In this guide, we want to teach you How To Install Tesseract OCR on Ubuntu 22.04.
Tesseract is an open-source optical character recognition (OCR) platform. OCR extracts text from images and documents without a text layer and outputs the document into a new searchable text file, PDF, or most other popular formats.
Tesseract is highly customizable and can operate using most languages, including multilingual documents and vertical text. Although the software can be used on Windows or Linux, this guide will be based on Mac operating systems which is done through the terminal application.
How To Install Tesseract OCR on Ubuntu 22.04
To install Tesseract OCR, you need to log in to your server as a non-root user with sudo privileges. To do this, you can follow our guide the Initial Server Setup with Ubuntu 22.04.
In this guide, you will learn to install Tesseract OCR from the APT repository and install it in the latest version from the source.
Follow the steps below to complete this guide.
Install Tesseract OCR on Ubuntu 22.04 with APT
By default, Tesseract OCR is available in the default Ubuntu repository.

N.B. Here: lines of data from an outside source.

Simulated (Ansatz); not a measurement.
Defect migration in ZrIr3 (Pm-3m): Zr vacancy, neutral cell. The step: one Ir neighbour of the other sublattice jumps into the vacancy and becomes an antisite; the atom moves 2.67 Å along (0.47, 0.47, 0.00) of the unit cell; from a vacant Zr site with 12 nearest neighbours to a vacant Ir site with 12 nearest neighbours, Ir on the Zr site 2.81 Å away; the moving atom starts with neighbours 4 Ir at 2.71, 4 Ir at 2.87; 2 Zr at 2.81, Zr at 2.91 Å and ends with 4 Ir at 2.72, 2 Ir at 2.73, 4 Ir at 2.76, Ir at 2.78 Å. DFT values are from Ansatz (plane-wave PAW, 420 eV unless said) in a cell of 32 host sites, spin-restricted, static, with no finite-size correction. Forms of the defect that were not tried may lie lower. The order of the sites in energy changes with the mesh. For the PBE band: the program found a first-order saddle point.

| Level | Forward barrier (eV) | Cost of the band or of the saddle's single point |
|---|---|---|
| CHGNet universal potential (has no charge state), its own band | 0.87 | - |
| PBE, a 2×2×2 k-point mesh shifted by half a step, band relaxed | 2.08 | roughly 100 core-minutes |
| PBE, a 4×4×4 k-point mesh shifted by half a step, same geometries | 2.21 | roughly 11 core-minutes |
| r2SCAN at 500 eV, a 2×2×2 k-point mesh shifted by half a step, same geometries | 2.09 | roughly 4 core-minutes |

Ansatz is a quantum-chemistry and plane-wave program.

First, you need to update your local package index with the following command:
sudo apt update -y
Then, use the command below to install Tesseract OCR on Ubuntu 22.04:
sudo apt install tesseract-ocr
Tesseract will install under /usr/share/tesseract-ocr/4.00/tessdata.
The convert command is useful for converting between image formats and resizing an image, blurring, cropping, despeckling, dithering, drawing on, fliping, joining, re-sampling and more.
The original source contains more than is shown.